Fiscal policies, zoning push schools out of town

February 22, 2004 | By Mac McClelland
and Keith Schneider
Great Lakes Bulletin News Service

 
MLUI/Gary Howe
  Pedestrians are rare on the road to Charlevoix’s new high school.

Eventually, every community must deal with worn-out school buildings — always a difficult decision because it involves educational goals, personal preferences, public policy, and cultural proclivities. Yet the decision is often predictable: Americans generally prefer new over old, large over small, and lavish over simple.

It turns out that state school construction policy in Michigan, what there is of it, is heavily tilted to satisfying those preferences.

When it comes to school construction Michigan can be viewed in one of two ways: It is either a model of local control, or a state that lacks direction and tends toward wasteful actions. Why? Unlike most states, Michigan exerts remarkably little oversight of school construction. The state also provides communities with easy access to huge amounts of capital that school boards are clearly prepared to borrow for construction, all of which is financed through local property taxes. Michigan also provides local school boards with the authority to decide how much to spend on schools and where to build them.

On one hand, communities have extraordinary opportunities to make informed decisions. In Escanaba, Jackson, and elsewhere, school boards embraced such flexibility, decided against conventional wisdom, renovated their existing schools, and saved money.

But such localized control also permits communities to depend on outside experts and local leaders who may have narrow agendas or incomplete information. For example, “free” consultations frequently convince school officials that building new is cheaper than renovating, even though research indicates that the opposite is almost always true. Renovation typically costs between $60 and $90 per square foot, new construction about $120 to $160 per square foot.

The Saga of Proposal A
Yet it is Proposal A that inadvertently triggered Michigan’s school construction boom. Proposal A was enacted with the best of intentions — narrowing the funding gap between wealthy and poor districts and reducing tax costs for businesses and homeowners. Its unexpected consequences, however, have been profound for many school districts and hundreds of communities in Michigan.

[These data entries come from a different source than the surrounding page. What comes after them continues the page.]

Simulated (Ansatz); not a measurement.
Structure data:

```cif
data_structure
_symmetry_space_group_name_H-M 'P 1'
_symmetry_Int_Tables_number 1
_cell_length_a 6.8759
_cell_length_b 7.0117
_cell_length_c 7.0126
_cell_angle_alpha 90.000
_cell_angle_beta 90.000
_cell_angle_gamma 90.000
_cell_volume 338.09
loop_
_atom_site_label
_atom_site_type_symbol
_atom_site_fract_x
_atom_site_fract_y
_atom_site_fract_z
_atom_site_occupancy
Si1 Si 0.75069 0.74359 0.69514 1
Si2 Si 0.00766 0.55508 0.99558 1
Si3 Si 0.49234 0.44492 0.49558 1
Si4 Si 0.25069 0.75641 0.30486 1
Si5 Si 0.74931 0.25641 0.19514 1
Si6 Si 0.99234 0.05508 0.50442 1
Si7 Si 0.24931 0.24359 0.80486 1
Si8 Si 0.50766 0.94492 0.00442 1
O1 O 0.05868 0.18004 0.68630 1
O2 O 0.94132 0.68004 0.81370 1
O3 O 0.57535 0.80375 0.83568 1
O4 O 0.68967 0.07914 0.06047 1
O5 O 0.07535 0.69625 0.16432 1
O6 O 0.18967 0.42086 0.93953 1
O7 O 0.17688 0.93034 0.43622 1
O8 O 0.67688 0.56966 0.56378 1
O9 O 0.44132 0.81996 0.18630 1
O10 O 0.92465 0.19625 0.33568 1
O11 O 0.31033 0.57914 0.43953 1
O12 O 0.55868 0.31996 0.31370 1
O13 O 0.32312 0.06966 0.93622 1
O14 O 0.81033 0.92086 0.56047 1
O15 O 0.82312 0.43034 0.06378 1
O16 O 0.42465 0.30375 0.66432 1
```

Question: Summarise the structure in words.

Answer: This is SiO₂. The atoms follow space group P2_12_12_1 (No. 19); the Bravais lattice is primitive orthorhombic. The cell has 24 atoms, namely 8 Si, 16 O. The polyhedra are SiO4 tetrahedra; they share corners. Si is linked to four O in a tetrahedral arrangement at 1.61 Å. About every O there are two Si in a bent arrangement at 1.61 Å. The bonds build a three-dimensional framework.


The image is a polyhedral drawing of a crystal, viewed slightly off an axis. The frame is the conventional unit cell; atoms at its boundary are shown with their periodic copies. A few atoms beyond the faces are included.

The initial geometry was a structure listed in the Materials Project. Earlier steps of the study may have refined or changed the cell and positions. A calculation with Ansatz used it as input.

Passed in 1994, Proposal A cut property taxes by 35 to 50 percent, raised the state sales tax from 4 to 6 percent, and made the sales tax the primary revenue source for public school operations. It also significantly reduced the per-pupil operating expenditure imbalance between wealthy and poor school districts because, before 1994, wealthy districts thrived on high property values, while poor ones starved on low property values. Today Proposal A redistributes money to schools at a base level of $6,700 per pupil.

But because the proposal also lowered property taxes for school operations by an average of 27 mils, it allowed school boards to request smaller millage increases — five or six mils — for either renovating old or building new school facilities. That is why the following year requests for construction bonds doubled and, in the decade since then, bonded debt for construction loans tripled from $4 billion to $12 billion while the student population increased a mere 4.5 percent.

And because Proposal A ties a school’s student population directly to how much money it receives from the state, it has also sharply increased overt competition for students among schools. Since each student is worth at least $6,700 in state funds, losing just three kids from one classroom means a loss of $20,100 in operating revenue for that classroom, while operational costs remain unchanged.

Heightened Competition
This competition can lead districts to build the most spectacular facilities they can afford. The state’s newest and largest example is Holt High School; built in an Ingham County farm field, it cost $67 million and has roughly twice the square footage of a Wal-Mart Super Center.

Parents and school officials often claim that newer, bigger schools mean better education. There is some preliminary research showing a correlation between classroom environment and performance — but not the age or size of the building. In fact Standard and Poor’s School Evaluation Services has found that, in some districts, the oldest schools house
the highest performances. And numerous studies demonstrate that other factors including lower student-teacher ratios, smaller schools, and more parental involvement have a much greater influence on academic performance.

But building new and big at the edge does have one undeniable correlation: The transformation of rural landscapes into suburbs. Families are moving from older neighborhoods in Lansing and East Lansing to new subdivisions near Holt High. Development around that school is increasing traffic congestion, calls for expensive roads, and pollution from storm water running off all of the new buildings and parking lots.

Meanwhile poor urban districts remain at a construction disadvantage because they have far smaller per-student tax bases than their suburban neighbors. To raise the same amount of money per student as a well-off district, a distressed, inner-city district usually must approve significantly larger millage proposals. This has proven to be a tough sell: Since 1996 construction bonds have failed in Flint, Grand Rapids, Saginaw, and Pontiac.

Outside the Zone
Further accelerating the construction boom at suburbia’s edges is the lack of local governmental authority in school board planning. Only the State Superintendent of Public Instruction has jurisdiction over site plans and buildings, and that is traditionally extended directly to school boards. A legal challenge of this law went to the Michigan Supreme Court, which in July confirmed that state law indeed does  “immunize school districts from local ordinances as they affect the content of a school site plan.”

The consequences are sometimes severe. Clarkston, in Oakland County, built a new school on such a poor dirt road that its buses cannot reach it during heavy rains and ice storms. Charlevoix built a new high school that disrupts the township’s master plan.

But even if schools complied with master plans, there would still be problems with local zoning ordinances, which often encourage sprawling development. Large building setbacks, requirements for very big parking lots, severe limitations on building heights, and the mandated separation of commercial from residential development make fitting a school into an existing neighborhood very difficult. It’s one more reason school districts decide to build at the edge of town, and why towns and villages need to adopt “smart codes” that are friendlier to building or expanding neighborhood schools.